All of the same painfully stupid arguments are back, and they have only gotten worse with repetition.
Two missions, one fight

The Wall Street Journal editors ask a typically obtuse question in response to the aborted attack on Iran:

After Barack Obama failed to enforce his “red line” in Syria in 2013, adversaries soon took advantage. Vladimir Putin snatched Crimea from Ukraine and moved into Syria, China pushed further into the South China Sea, and Iran expanded its proxy wars in the Middle East. Will they draw similar license now from Mr. Trump’s stand-down?
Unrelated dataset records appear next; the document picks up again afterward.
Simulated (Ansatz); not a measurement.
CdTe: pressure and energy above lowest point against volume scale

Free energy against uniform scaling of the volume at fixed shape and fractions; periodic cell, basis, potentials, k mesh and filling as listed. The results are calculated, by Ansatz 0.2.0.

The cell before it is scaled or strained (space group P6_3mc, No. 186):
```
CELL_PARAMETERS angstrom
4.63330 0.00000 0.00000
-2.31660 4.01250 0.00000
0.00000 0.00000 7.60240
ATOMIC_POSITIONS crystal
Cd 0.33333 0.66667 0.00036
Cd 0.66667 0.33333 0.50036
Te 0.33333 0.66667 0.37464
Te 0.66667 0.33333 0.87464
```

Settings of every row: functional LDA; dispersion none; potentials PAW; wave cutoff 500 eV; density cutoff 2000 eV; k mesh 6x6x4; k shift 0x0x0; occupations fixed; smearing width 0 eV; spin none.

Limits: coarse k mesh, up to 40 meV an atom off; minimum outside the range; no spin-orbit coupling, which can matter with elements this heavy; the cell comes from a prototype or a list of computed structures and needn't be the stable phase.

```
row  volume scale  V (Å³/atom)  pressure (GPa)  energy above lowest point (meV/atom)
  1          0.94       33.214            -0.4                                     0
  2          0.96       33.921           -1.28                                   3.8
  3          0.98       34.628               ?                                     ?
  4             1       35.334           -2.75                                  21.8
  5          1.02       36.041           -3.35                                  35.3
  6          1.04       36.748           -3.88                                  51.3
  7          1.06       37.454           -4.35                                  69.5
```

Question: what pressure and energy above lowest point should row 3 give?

Hawks have spun many absurd and unfounded myths about the consequences of the so-called “red line” episode from 2013, but perhaps the silliest of these is the idea that the U.S. encouraged other states to become more aggressive than they would have been otherwise because Obama chose not to bomb the Syrian government. Every tired hawkish cliche and canard has been on display in the tedious debate over this non-event, and we see them again in this editorial. Once again, we hear baseless complaints about supposedly lost “credibility.” There is the usual American-centric arrogance of thinking that the actions of all other states hinge on what the U.S. does or doesn’t do. There is the refusal to acknowledge the agency of other governments that will act according to their perceived interests no matter what the U.S. may or may not do. There is also the illogical and irrational mistake of treating everything that comes after a certain event as an effect of that event. All of our foreign policy debates have grown worse and dumber as a result of the endless whining about Obama’s decision not to violate the Constitution almost six years ago. Now all of the same painfully stupid arguments are back, and they have only gotten worse with repetition.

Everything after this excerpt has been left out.